HOA foreclosures are being challenged on multiple levels in SC

Standard

The HOA won in a recent Court of Appeals case

In January, I blogged about a Federal class action lawsuit filed in Charleston seeking to invalidate non-condo foreclosures by owners’ associations. You can read that blog here but the short version is that the suit challenges foreclosures on the grounds that these non-profit corporations don’t have the power to create liens for unpaid assessments prior to obtaining judicial judgments. Condominium associations established through the Horizontal Property Regime Act have statutory authority to create liens, but the power of non-condo projects is created by restrictive covenants. We’ll have to wait and see how that suit turns out, but if the plaintiffs there are successful, foreclosure practice will change drastically in South Carolina.

gavel house

Our Court of Appeals decided a case* on April 4th that could have made drastic changes in another way. In fact, Richland County’s Master-in-Equity, Joseph Strickland, stated in his order that “the practice of homeowners’ association foreclosures would effectively be eradicated if (the Plaintiffs’) position came to bear.”

This appeal was handled by the law office of my friend, Brian Boger, a Columbia lawyer and well-known champion of consumers’ rights. The appeal argued that the $3,036 successful bid “shocked the conscience” and violated equitable principles. The parties agreed that the home was valued at $128,000. There was a mortgage balance of $66,004, leaving equity of $61,996. The Hales did not argue that there were irregularities in foreclosure process, but instead argued that the low bid should have encouraged the Master to use his gavel to “do equity”.

Comparing the successful bid to their equity using the “Equity Method”, the Hales argued that the bid amounted to 4.8% of the fair market value of the property. The HOA argued, using the “Debt Method”, that the bid must be added to the senior mortgage balance to judge its sufficiency because the successful bidder would have to pay the senior mortgage to have good title. In this case, using the Debt Method, the bid amounted to 54.94% of the fair market value. The Court of Appeals agreed that the Debt Method was the proper method for considering a senior encumbrance in a foreclosure.

The Court found no South Carolina cases that expressly weighed the two methods of judging a bid, but pointed to prior cases that considered the amount of a senior mortgage in the determination and found a 3.15% bid sufficient. One reason the Court of Appeals prefers the Debt Method is that it will result in “fewer set asides”.  In other words, the Court of Appeals is not interested in upsetting the foreclosure practice applecart at this point.

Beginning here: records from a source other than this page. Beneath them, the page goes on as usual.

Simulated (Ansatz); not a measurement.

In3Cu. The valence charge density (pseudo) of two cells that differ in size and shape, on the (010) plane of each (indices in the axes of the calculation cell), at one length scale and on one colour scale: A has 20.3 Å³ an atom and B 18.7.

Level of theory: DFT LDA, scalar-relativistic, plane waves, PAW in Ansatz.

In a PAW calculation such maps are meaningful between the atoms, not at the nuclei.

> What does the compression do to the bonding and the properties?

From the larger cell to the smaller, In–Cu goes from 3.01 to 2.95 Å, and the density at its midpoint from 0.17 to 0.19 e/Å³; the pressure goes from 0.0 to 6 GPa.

Justice Lockemy dissented, stating that he thought it improper to give a judicial sale buyer credit for assuming a debt it is not legally required to pay. He said the Court’s decision could create a perverse circumstance where a judicial sale bidder purchases property for a de minimis amount simply to capitalize on rental revenue until the senior lienholder forecloses. The majority called this argument a solution in search of a problem because there was no evidence that the successful bidder in this case was engaged in such a scheme and because the successful bidder must satisfy the mortgage to obtain clear title.

Foreclosure practice in South Carolina remains the same…for now.

* Winrose Homeowners’ Association, Inc. v. Hale, South Carolina Court of Appeals Opinion 5549 (April 4, 2018)

Scary telephone identity compromise story from one of our own

Standard

Our company distributes a great publication, Fraud Insights, which tells scary fraud stories every month. Lisa Tyler, National Escrow Administrator, edits this publication and does a great job keeping us informed about new scams. A Fraud Insights story in March came from one of our company employees who told her personal identity compromise story to prevent it happening to the rest of us. I’m going to translate the story to South Carolina terms and call the victim Pam Paralegal.

Pam Paralegal was working on a messy residential purchase file in her office in Charleston and was not focusing on the telephone call on her cell phone that she received purportedly from her personal bank. The caller ID was indeed Pam’s bank’s name. When Pam answered, the caller identified herself as Jill Jones and said she was with the fraud department of the bank. Ms. Jones said she was going to text a code to Pam to confirm Pam’s identity.

scammer calling

Pam received the text code and read it back to Ms. Jones.  Ms. Jones then asked if Pam had authorized a $1,000 transfer from her account that morning. Pam said that she had not made that transfer. Pam told Ms. Jones that she would log into her online account to determine whether that transfer was showing up, but Ms. Jones told Pam the bank had already shut down her ability to access her account via the Internet. Ms. Jones told Pam that she needed her to read off an additional text code to authorize the shutdown. When Pam read the second text code back, the phone line went dead.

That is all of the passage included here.